CD/DVD/ISO images, readcd adding extra bytes at EOF?

Ben Scott dragonhawk at gmail.com
Tue Sep 19 09:23:00 EDT 2006


On 9/19/06, aluminumsulfate at earthlink.net <aluminumsulfate at earthlink.net> wrote:
> I too have seen something like this... ironically enough only on Red Hat 6.

  FWIW, this was on Debian "Etch" (current "testing"), with kernel
2.6.17.  The drive was a Plextor 716 connected via Firewire.

  Hmmm, I'll try it with another drive when I get home tonight, just
to see if it makes a difference.

> When copying data cds using dd (with no count= argument) ...

  I know dd doesn't always do the right thing when it comes to CDs.  I
assume this is because CDs are not, technically, simple block devices,
like hard disks are.  You can have multiple sessions, multiple tracks,
and various other magic I don't understand.  The readcd command
understands the CD magic and does the right thing.  Or so I'm told.

> Ever since then, I run an extra "dd skip=" just to make sure it got the right
> device length.

  Hmmm.  Good idea, and something I'll keep in mind in the future.
But I really don't want to get in the habit of truncating things
without understanding what the heck is going on.  :)

> I don't know how readcd reads the cd, but I know that dd has a
> "conv=sync,noerror" option.  This tells dd, when it encounters a read
> error, to pad the read sector with ASCII 0 and to try to keep reading.

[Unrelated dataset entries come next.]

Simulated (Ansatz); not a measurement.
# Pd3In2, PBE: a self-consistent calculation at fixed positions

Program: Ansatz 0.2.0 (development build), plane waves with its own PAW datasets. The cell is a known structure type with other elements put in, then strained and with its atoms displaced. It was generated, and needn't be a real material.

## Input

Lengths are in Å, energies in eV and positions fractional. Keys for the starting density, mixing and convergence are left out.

  No command reported any errors (other than the cmp mismatch), and
there was nothing bad in the kernel log.

> So, maybe the actual spiral of pits pressed into the surface
> of the disk is a few sectors shorter than the disc's table of contents
> claims it is.

  I would expect that to result in some kind of I/O error, SCSI puke,
or similar.  I've certainly seen *plenty* of those before.  :)

> Or it could just be one of tohse Red Hat things. :)

  In all seriousness, I've had this sort of thing happen with the
discs from other distributions, and obviously I wasn't running Red Hat
at the time, so I don't think that's it.